Meadowview Elementary School
Principal: Zandra Sherwood
This year round school has earned recognition for its achievement in standards-based learning in math and reading. Principal Sherwood has cultivated a staff that more than meets the No Child Left Behind Act's standard for teacher qualification: she only hires teachers who hold a Master's Degree or higher. The View, as members of the Meadowview community refer to it, employs the Reading First program, which provides every student in grades one through three with three uninterrupted hours of reading instruction. Teachers utilize a fusion of strategies, ranging from text reading and writing workshops to vocabulary and print conventions - all of these methods are based on state, national, and international competency standards. Math at Meadowview teaches students to solve real world problems, reason effectively, and make logical connections. The use of songs, wireless remote controlled math trivia games, and dance make the learning of basic concepts fun for students. Meadowview is producing students that not only achieve academically, but also love learning and take pride their school.
Monroe Primary School
Principal: Donna Bishop
The exemplary initiatives at Monroe Primary School are almost too many to count. EDNA Goble Guided Reading program offers every student 45 minutes of leveled reading, which means that they are grouped with other students based on their reading ability for that portion of the day so that their specific needs can be addressed. Mathematics is also taught for 45 minutes each day in groups organized according to skill level. Monroe Primary's teachers have an average of 15 years of teaching experience and Principal Bishop is an active participant in Georgia's Leadership Institute for School Improvement. All staff members have received training in Learning Focus Strategies, which use essential questions, rubrics for assessments, and daily writing to help students achieve. The innovative programs at Monroe are all part of a larger comprehensive school design, which incorporates research and best practices to prepare students for entry into upper elementary school.

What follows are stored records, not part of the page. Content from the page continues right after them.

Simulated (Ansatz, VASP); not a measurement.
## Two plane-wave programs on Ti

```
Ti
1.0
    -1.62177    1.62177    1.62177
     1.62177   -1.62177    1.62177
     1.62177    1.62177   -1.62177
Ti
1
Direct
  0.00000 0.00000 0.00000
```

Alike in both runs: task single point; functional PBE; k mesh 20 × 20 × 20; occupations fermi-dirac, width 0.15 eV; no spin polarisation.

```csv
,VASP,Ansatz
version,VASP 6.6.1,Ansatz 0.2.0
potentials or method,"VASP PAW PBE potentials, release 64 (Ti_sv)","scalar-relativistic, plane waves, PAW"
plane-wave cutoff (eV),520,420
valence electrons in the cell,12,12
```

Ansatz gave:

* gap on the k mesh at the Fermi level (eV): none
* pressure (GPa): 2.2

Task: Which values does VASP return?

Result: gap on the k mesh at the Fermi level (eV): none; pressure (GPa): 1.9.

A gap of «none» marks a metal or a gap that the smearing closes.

Gainesville Elementary School (GES)
Principal: Shawn McCollough
Part of the mission at Gainesville Elementary is "expecting and celebrating excellence." Expectations of teachers are high. Disaggregated performance data is regularly posted on a website that anyone can access - and it is listed by individual class so that every teacher is held publicly accountable for the successes or difficulties his or her students are having. Students at GES benefit from cross grade teaming, which allows them to rotate between four different teachers who each specialize in reading, language arts, math, and test preparation, thereby allowing them access to the highest quality instruction in each subject area. GES addresses the needs of its diverse population, of whom 90 percent qualify as high poverty and nearly 70 percent are ESOL students, with an extended school day for low performing students that gives them extra training on basic skills in reading, language arts, and math. GES also reaches out to the parents of immigrant children with a Family Literacy Program that allows parents to attend classes during the school day to learn how to read. The high standards of excellence in place at Gainesville Elementary in combination with partnerships with organizations such as NASA and Even Start Family Literacy ensure its students not only have an equal opportunity to learn, but also that they achieve to the highest levels.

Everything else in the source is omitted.